Croak is a play on words- croque monsieur is a famous sandwich. If I can find someone to translate this for me I might do it up, just a 10 minute sketch now but I think it is kind of fun.

 

 

 

 

 

 

 

Tanzania to Solwezi, Zambia- a slideshow set to Zambian music

These are photos from the moment we landed in Dar Es Salaam, Tanzania, across 1500 km of Tanzania to Solwezi, Zambia, where we met up with Travis, who is serving as a Peace Corps Volunteer in a small village not far from Solwezi.  Coming up,  our days in his village.

 

https://www.youtube.com/watch?v=UKXpMILbwFU&list=UUl7YKIwsWVvA_jQrQVcxYRg

Update from Lusaka

June 14th

Hello from Lusaka, the capitol of Zambia. 3 fantastic days in our nephew’s village (he is in Peace Corps), what lovely people and what a totally fabulous welcome we received! Rustic conditions, to put it mildly, even the bus rides were arduous and there was a 1 1/2 hour walk in the dark but under a full moon to end the 12 hour day. More to come when I have time on the net.

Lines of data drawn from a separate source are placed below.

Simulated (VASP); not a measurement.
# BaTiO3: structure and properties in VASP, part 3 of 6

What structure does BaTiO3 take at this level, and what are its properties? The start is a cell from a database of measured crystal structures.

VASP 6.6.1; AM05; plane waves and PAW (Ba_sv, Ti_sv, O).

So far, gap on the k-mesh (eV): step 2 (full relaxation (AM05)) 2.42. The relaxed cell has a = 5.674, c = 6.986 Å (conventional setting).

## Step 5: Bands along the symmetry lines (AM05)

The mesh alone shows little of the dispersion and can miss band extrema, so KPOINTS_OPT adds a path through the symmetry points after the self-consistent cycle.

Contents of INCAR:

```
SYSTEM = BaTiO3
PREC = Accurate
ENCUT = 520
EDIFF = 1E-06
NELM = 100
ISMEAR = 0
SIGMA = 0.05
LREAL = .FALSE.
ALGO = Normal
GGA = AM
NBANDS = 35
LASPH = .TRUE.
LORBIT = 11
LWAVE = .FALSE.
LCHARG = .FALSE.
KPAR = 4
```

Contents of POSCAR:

If you have a Facebook account you can read my hand written journals with illustrations.  I have not uploaded to google+ yet.  I can not post them here without more work than I can probably manage to do right now.

From Dar Es Salaam, Tanzania

Seven hours from Madrid and you are smack dab in the middle of the Islamic world.  It hardly looks it from an air traveler’s point of vierw.  Dubai is flooded with oil money and the large modern steel and glass buildings strut out from the coastal landscape as you descend.  The world’s tallest building seems to zig zag its way into the clouds.

Three hours and a $15 quiche for one lunch later we were on our way.  It’s about 5 hours to Dar Es Salaam.  Fortunately we slept a bit along the way.  In my case, I struggled with much pain in the coccyx.  It seems I need a special pillow as not even the ibuprofen worked.

Once at the airport it took an hour to get the visa and $100 each.  Quite expensive for a three day visit.  Fortunately our ride was still waiting as we emerged and we got into a small van, only slightly beat up.  It took another hour to get to the hotel we’d booked.

Along the way people offered a wide variety of goods for sale to the drivers stuck in the traffic.  Women wearing brightly colored dresses carried a root vegetable on their heads, their skull cushioned by a round cloth.  Men carried sporing goods, traffic warning triangles for when you break down, bright plastic watches, and large bags of cashews.  Local buses lumbered in and out of the lanes.  These buses have been around a while.  It’s hot, about 92f/32c and the bus windows are all open.

Our downtown hotel sits on an unpaved street.  We are warmly welcomed, ushered everywhere from the front door to our hotel room.  A gorgeous huge bed is also very welcoming, as is the fully tiled bathroom.  You have to wait for the hot water tank to warm up, but once that is done, it’s a great shower with room for a pony.

Our traveling companions are in the hotel next door.  They have made the trip from Texas, arriving the day before.  We had a very spicy curry, a decent pizza, some tomato soup.  Nary a fried grasshopper in sight.

 

Travels

Our time in Valencia is coming to an end, at least for now.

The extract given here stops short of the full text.